Created by the New Jersey Historical Society in conjunction with the American Social History Project. Janet Rassweiler, project director; Ellen M. Snyder-Grenier, online exhibition curator; Pennee Bender, producer; Andrea Ades Vasquez, co-producer and designer; Joshua Brown, co-producer and artist.
Reviewed Nov. 10–11, 2003.

For those who know the state mainly by driving through it, the New Jersey Turnpike is New Jersey, a fact not always appreciated by natives. This online exhibit, created to commemorate the fiftieth anniversary of the highway’s opening in 1951, demonstrates the turnpike’s place in local identity as well. It is not just the old joke, which opens the exhibit, “What exit are you from?,” that matters. The turnpike, by inspiring popular culture and influencing social relations as well as creating a distinct landscape, has had a powerful influence in shaping New Jersey’s sense of itself.

Divided into three main sections—“Building It”, “Driving It”, and “Telling It”—the exhibit provides an easily navigated set of pathways illustrating the turnpike’s nature and impact. Introductory narratives provide context both for New Jersey and the nation. Film clips, not incidentially sponsored by beneficiaries from construction and operation, provide a window into the great anticipation behind such widely promoted public works projects. The inclusion of oral histories, song lyrics and poetry, and images of material and commercial culture suggest how the experience of traveling extended well beyond movement between discrete locations into sites of memory. An extensive bibliography and a set of linkages allow visitors of all ages to pursue their interests in the general subject of automobile history and the New Jersey experience.

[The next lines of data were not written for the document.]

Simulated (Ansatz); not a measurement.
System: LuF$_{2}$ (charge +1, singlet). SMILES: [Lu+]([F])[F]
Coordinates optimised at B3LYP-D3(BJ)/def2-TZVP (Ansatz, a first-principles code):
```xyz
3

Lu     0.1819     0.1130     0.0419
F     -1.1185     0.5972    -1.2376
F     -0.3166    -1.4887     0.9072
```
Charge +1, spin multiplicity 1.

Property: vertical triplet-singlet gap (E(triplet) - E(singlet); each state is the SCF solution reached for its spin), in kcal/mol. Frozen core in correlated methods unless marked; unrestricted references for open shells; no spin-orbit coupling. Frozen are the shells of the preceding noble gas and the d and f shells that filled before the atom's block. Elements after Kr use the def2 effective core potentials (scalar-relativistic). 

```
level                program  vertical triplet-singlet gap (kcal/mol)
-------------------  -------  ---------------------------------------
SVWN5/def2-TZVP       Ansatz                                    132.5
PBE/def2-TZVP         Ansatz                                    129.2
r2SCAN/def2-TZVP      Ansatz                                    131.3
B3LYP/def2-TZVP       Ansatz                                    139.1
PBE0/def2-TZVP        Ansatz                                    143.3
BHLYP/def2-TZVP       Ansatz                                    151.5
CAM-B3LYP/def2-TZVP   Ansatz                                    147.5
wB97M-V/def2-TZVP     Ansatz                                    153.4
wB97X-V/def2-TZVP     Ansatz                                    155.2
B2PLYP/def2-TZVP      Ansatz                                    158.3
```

Turnpike Construction Divides a City
Elizabeth, New Jersey

Historians should find the site suggestive if not fully comprehensive. The exhibit does not shy away from the controversial elements that accompanied the more celebratory statements about the highway over the years. One section details the opposition to the highway department’s decision to run the turnpike directly through Elizabeth. The familiar bright colors of the picture postcard reproduced to demonstrate the results can only heighten the irony that “progress” had its costs. Similarly, a selection of news articles details the efforts of citizens in East Brunswick to blunt the ill effects of later improvements.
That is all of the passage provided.